Recently the Wall Street Journal published Amy Chua’s essay titled “Why Chinese Mothers Are Superior.” With a headline like that, it’s no wonder that it has generated more than 7,000 comments—more than any article in the history of WSJ.com—ranging from praise, to disbelief, to fury. Like any controversial issue born on the Internet, the essay has attracted bloggers of all ages and backgrounds looking to voice their own opinions on parenting, success, and happiness.

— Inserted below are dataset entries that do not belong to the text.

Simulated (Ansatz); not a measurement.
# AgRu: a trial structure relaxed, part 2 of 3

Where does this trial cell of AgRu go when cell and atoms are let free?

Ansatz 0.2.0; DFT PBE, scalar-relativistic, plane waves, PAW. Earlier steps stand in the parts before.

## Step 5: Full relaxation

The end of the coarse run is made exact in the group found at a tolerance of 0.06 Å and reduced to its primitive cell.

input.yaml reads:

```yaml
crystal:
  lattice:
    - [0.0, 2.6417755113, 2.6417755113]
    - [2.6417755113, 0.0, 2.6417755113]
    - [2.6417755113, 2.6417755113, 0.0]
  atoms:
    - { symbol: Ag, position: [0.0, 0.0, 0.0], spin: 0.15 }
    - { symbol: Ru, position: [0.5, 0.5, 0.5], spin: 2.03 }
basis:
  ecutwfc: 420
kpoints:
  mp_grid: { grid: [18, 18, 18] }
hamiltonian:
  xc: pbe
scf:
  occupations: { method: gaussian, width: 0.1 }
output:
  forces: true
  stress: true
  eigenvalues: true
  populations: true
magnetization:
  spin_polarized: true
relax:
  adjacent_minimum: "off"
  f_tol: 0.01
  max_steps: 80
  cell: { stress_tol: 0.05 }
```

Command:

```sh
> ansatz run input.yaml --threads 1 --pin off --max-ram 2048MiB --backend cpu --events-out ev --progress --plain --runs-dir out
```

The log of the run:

In the essay, Chua suggests that her daughters’ successes were brought about by a strict upbringing filled with denials and insults. In her system, her children were not allowed to, among many other things:
• choose their own extracurricular activities
• get any grade lower than an A
• not be the No. 1 student in every subject except gym and drama
• play any instrument other than the piano or violin
• not play the piano or violin.
Yes, Chua is clearly being tongue-in-cheek when she writes about her methodology, yet that does nothing to change the reality that this is how she raised her kids; her daughters really weren’t allowed to go to sleepovers, or to not play the piano or violin. When her daughter Lulu was seven years old, Chua threatened to donate her dollhouse to the Salvation Army piece by piece until Lulu had perfected “The Little White Donkey” on the piano. Some readers, parents and children alike, no doubt, were perfectly aghast at this particular story. It worked, though—Lulu finally, and proudly, mastered the song, and Chua’s eldest daughter played in Carnegie Hall at age 14.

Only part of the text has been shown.